The work directly addresses whether magnetic, non-centrosymmetric PrAlGe hosts Weyl fermions whose Berry curvature governs transport. Surface-sensitive ARPES detects topological Fermi arcs with asymmetric connectivity across Γ–M, and closed-loop analyses reveal chiral edge modes indicating projected chiral charges ±1. Bulk-sensitive SX-ARPES demonstrates linear Weyl cone dispersions near EF at momenta consistent with theory. Transport shows a sizable anomalous Hall effect whose magnitude and carrier-density dependence match the calculated intrinsic Berry-curvature contribution. The spatial correlation between ARPES-observed Fermi arc endpoints and Berry-curvature hotspots in calculations substantiates a surface–bulk–transport correspondence. Collectively, the findings confirm a Weyl semimetal phase in PrAlGe where broken inversion and time-reversal symmetries yield strong Berry curvature effects, establishing PrAlGe as a platform to explore topological responses including anomalous Hall and potentially unconventional photocurrents.

The study establishes PrAlGe as a magnetic, non-centrosymmetric Weyl semimetal. Using ARPES, it observes topological Fermi arcs and bulk Weyl cones near the Fermi level with projected chiral charges ±1, and transport reveals a large intrinsic anomalous Hall effect consistent with Berry curvature from the Weyl band structure. The demonstrated surface–bulk–transport correspondence links spectroscopic topology to macroscopic response. Future directions include exploring photogalvanic and nonlinear Hall effects enabled by simultaneous breaking of inversion and time-reversal symmetry, leveraging spin-polarized topological currents for all-electrical spin generation without entropy production, and using soft ferromagnetism to magnetically control topological currents. Further high-resolution, low-temperature bulk probes may resolve Zeeman splittings and refine the Weyl node characterization.

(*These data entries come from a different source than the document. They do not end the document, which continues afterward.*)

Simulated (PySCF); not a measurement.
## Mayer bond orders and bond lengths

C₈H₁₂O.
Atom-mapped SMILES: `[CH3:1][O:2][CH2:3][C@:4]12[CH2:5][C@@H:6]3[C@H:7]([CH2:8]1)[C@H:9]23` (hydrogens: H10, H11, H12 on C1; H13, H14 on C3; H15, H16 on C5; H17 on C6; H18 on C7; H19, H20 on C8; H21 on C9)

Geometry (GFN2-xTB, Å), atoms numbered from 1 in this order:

Soft X-ray ARPES measurements were performed at temperatures comparable to TC and with 40–80 meV energy resolution, which, together with spectral linewidths, prevented a clear resolution of Zeeman splitting of bands. Some features (e.g., precise Weyl node energies and separations) are inferred within experimental resolution and guided by calculations; improved resolution and temperature conditions could provide more quantitative detail.